Skip to content
New issue

Have a question about this project? Sign up for a free GitHub account to open an issue and contact its maintainers and the community.

By clicking “Sign up for GitHub”, you agree to our terms of service and privacy statement. We’ll occasionally send you account related emails.

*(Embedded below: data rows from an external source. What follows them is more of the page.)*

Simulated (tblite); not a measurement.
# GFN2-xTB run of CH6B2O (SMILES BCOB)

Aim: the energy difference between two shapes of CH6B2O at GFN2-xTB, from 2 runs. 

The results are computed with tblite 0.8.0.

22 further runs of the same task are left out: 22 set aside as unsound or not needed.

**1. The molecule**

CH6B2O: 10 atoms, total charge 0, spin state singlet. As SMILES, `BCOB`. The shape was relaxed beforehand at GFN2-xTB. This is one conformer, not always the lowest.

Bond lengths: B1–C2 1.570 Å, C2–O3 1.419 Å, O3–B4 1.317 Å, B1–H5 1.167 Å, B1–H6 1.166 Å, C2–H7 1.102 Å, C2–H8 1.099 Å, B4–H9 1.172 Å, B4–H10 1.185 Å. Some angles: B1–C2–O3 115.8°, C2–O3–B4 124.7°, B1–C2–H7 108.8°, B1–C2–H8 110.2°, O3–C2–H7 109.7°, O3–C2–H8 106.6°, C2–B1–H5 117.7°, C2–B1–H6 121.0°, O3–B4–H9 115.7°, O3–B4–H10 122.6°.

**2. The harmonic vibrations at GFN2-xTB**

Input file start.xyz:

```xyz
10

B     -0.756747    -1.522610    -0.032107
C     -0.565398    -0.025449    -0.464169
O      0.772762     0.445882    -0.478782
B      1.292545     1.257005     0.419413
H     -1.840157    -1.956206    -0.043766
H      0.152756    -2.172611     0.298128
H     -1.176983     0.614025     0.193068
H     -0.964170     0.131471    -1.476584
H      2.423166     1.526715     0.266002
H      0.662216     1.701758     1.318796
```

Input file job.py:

Already on GitHub? Sign in to your account

Speed comparison with cKDTree in Python #100

Closed
LimHyungTae opened this issue Jan 8, 2025 · 6 comments
Closed

Speed comparison with cKDTree in Python #100

LimHyungTae opened this issue Jan 8, 2025 · 6 comments

Comments

@LimHyungTae
Copy link

LimHyungTae commented Jan 8, 2025

I experienced the fast speed of small-gicp and wanted to use it in my Python code as follows:

import yaml
import small_gicp
import open3d as o3d
import numpy as np
from scipy.spatial import cKDTree
import time

if __name__ == "__main__":

    full_pcd = o3d.io.read_point_cloud("/home/shapelim/tmp/scene_rgb.ply")

    start = time.time()
    locs_in = np.array(full_pcd.points)

    tree_pcd = cKDTree(locs_in)

    dis, idx = tree_pcd.query(np.asarray(full_pcd.points), k=1, workers=-1)
    end = time.time()

    pcd1_cloud = small_gicp.PointCloud(locs_in)
    sg_tree = small_gicp.KdTree(pcd1_cloud)

    idx2 = []
    dis2 = []
    for point in locs_in:
        found, idx_tmp, sq_dist = sg_tree.nearest_neighbor_search(point)
        idx2.append(idx_tmp)
        dis2.append(sq_dist)

    end2 = time.time()

    k = 1  
    num_threads = 48

    sg_tree2 = small_gicp.KdTree(pcd1_cloud)
    k_indices, k_sq_dists = sg_tree2.batch_knn_search(locs_in, k, num_threads)
    end3 = time.time()

    print(end - start, "sec")
    print(end2 - end, "sec")
    print(end3 - end2, "sec")

However, surprisingly, it was slower than cKDTree in scipy.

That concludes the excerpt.